Pateker FVL9 Dash Cam Review
- Excellent daytime video quality
- Adequate night video quality
- Acceptable still photographs
- Straightforward user interface
- Reliable over long-term use
- Built in battery lasts long enough to snap a few photos or a short video once the power is unplugged
- Size makes it visible from outside the car
- GPS available but not included
- Poor mounting system
- “High Resolution” still images are just lower resolution photos that have been upsized
Summary: The Pateker FVL9 Dash Cam does all the things that a car blackbox camera should with excellent video quality and high reliability. It makes a great day-to-day dash cam if you don’t need features like record while parked or built in GPS.
Where to Buy
Pateker FVL9 Dash Cam:
Build Quality & Appearance
In terms of a dash cam, the FVL9 is pretty standard fare. It is made of black shiny plastic that is well constructed but the glossy plastic picks up fingerprints like crazy. The screen is adequate resolution, but not HD. The buttons feel nice and the device is pleasant to use. There’s one thing worth mentioning: the camera is quite big. When installed on my windshield there’s no way I could hide it behind my mirror and in the city I live in I wouldn’t keep it permanently installed in my car for fear of my car being broken in to.

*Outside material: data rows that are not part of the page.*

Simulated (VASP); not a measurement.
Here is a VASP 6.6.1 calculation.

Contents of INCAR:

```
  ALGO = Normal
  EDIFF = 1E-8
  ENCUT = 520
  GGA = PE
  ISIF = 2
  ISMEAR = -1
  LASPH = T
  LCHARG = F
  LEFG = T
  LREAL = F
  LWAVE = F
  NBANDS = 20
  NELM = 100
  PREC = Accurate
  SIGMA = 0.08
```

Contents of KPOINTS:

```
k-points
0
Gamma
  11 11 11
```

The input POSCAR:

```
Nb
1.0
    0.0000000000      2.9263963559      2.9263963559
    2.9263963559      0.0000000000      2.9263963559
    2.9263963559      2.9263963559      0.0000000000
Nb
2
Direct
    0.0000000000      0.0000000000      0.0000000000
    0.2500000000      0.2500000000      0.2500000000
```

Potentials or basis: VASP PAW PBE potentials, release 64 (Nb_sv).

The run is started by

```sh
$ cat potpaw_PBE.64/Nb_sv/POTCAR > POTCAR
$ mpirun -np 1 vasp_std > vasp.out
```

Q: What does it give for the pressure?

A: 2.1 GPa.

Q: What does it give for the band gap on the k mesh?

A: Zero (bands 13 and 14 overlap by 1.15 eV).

Another thing I noticed immediately was an issue with the mounting hardware. While the actual piece that sticks to the dash was fine, the connection between the mount hardware and the camera is just a piece of plastic that slides into place. There is no clip that holds it, only friction. I worry that this plastic piece will wear down over time.
The most important part of a dash camera is its video quality and this is a section where the Pateker FVL9 delivers. During the day the video is extremely sharp, full of color and detail. It transitions from light to dark sections with ease and does an excellent job handling exposure. Overall, I found it averaged slightly dark, but there is an exposure compensation setting to fix that. Occasionally I noticed a loss of detail from compression but it didn’t seem to be an issue on faster memory cards.
At night, the video is adequate. It’s not as bright as some cameras I’ve tested but it fared significantly better in brightness and detail than most; and compared to my GoPro Hero HD, the difference is astounding.
Audio is great when the car isn’t moving. When it is moving, it seems to use some sort of noise cancellation – and because my car is quite loud that means it takes away almost all sounds including my voice. It isn’t strong enough to pick up voices from outside of the car, but it will at least record whatever you have to say.
Here are some video samples. Click for full resolution:
The still photo quality of this camera is adequate for capturing quick images. That being said, I almost immediately noticed that the actual resolution of the still images is somewhere around 3 MP, so there is no point setting the camera to 12 MP because the images just take up more space for the same overall quality. (Editor’s note: The sensor is actually 3.5 MP)
Here are some samples. Click for higher resolution:
The color and exposure of the images is great and there’s even an antishake setting that helps when it is darker out. They’re of comparable quality to a lower resolution mobile phone picture (think HTC One M7/8) in terms of noise and detail.
The built in battery of this device is only meant to last a few minutes to document the aftermath of an accident. For this purpose it delivers acceptable and I found myself able to film little clips and wander around my house for at least ten minutes before the FVL9 started warning me that the battery was empty. This should be enough for a quick accident scene clip and a few pictures – about what a dash camera is meant for.
Screen, Buttons & UI
Even though the button layout is a bit strange, once I figured out what each button did I had no problem navigating through the cameras features. In fact, for this type of device it was very straightforward. This is a big win for this camera compared to other cameras in its field.
The camera has worked perfectly with loop recording, overwriting, power on recording and any of the standard dash camera features. Even the G sensor works like it should with 3 settings for sensitivity in case one of them has too many false positives. I set it to ‘low’ which rarely activates, but with a 32GB card in the camera if I have an incident I don’t have to worry about clips being overwritten anyways.
This camera is based around the Novatek NT96650 Processor and the 3.5MP Aptina AR0330 sensor. This is a good thing as this sensor and processor combination is known to produce great image quality for the price.
One initial negative thing that I noticed was the power cable is built into the car adapter. This is problematic for people like me who only have one lighter jack in my car and would like to charge a phone and use the camera at the same time. I have contacted Pateker to let them know my suggestion to include a Lighter Jack to 2 USB port adapter and a long separate cable. In the meantime I’d advise purchasing a long mini USB cable and a multi port plug if you plan on permanently installing this in your car and do not have a spare lighter jack.
Price at time of review: $118.99 CAD
The Pateker FVL9 does what a dash camera should do quite well: it has excellent video quality and decent still images. It exposes right, starts and stops when it should and has acceptable audio. A few quirks keep it from being perfect, but it will be a trustworthy addition to my car.